I’m sure some people have rolled their eyes at stories I’ll tell, but if I claimed I was benching 400 and fucking models after I finish my PhD work at Harvard one could just block me out because it would be obvious I was lying.

If someone makes even an very improbable claim, if there is no way that they are directly profiting/benefiting from it, then it's more likely to be true than if there is some incentive to lie. I think more often than not people are telling the truth but maybe omit or embellish some details. Maybe that 400 pound bench press is real but the part about steroids is omitted .

I like to default on the side of believing people. I think it a more helpful mindset to have. I remember many years ago on a forum people were discussing some way to make money, and most people were dismissive that it was fake. I set out to replicate it, and indeed it did work.

if there is no way that they are directly profiting/benefiting from it, then it's more likely to be true than if there is some incentive to lie.

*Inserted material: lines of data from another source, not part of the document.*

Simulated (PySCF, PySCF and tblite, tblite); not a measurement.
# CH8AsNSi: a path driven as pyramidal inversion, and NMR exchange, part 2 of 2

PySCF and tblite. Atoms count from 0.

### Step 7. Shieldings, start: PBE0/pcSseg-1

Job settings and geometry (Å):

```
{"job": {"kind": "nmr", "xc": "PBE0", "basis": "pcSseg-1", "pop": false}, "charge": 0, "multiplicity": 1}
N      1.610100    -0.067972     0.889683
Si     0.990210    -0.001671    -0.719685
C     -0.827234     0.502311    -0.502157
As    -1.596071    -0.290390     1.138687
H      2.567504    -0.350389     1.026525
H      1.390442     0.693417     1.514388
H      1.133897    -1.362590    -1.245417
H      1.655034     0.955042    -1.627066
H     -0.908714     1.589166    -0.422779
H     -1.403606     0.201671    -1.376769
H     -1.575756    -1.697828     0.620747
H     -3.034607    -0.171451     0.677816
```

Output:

The incentive to lie is often just to gain credibility. /r/climbharder has more users than there are people in the united states who climb as hard as the typical user on there claims to climb. But I can see the temptation: you know the advice you want to give is good, but you also no one will take you seriously if you say you only climb v5, so you call yourself a v8 climber just to get your point across.

Profit/Benefit probably isn't a good metric, because more people will be willing to lie for the minor benefit of credibility on reddit than will be willing to lie for money. The bigger benefit carries a bigger perceived ethical cost to lying; lying to steal money is much worse than lying to get laid or lying to win an argument with a stranger.

But there are a lot of ways to soften a 400lb bench press (or any other achievement, I'm probably guilty of a good number of them myself!)

-- I can bench 400 (but I'm otherwise a fat unathletic slob living in my parents basement, bench is just my one achievement so it is what I bring up)

-- I can bench 400 (once, with a little help from my spotter, maybe, and I've never done it again, but dammit it happened!)

-- I can bench 400 (with a great deal of chemical aid)

I like to default on the side of believing people.

A default is something you use when you have no information. Whether someone's claim is improbable is not only information, but really important information.

I remember many years ago on a forum people were discussing some way to make money, and most people were dismissive that it was fake. I set out to replicate it, and indeed it did work.

The term "fake" is vague here. Were there claims that the person didn't do what he said at all? That he did but left out information? That he did but achieved his result only by luck?

Also, what was it? Because if you don't tell us what it is, it's hard to figure out whether you were just lucky, whether you left something out, etc.

Something to do with social media. People didn't think he was making as much as he claimed. It was not luck related, but something I felt I could reproduce. Anyone can pretend or claim to be making money. I decided to see if it was possible using the information provided.

Was this on the old subreddit? I can remember a few. Were people saying that markets couldn't possibly be so inefficient?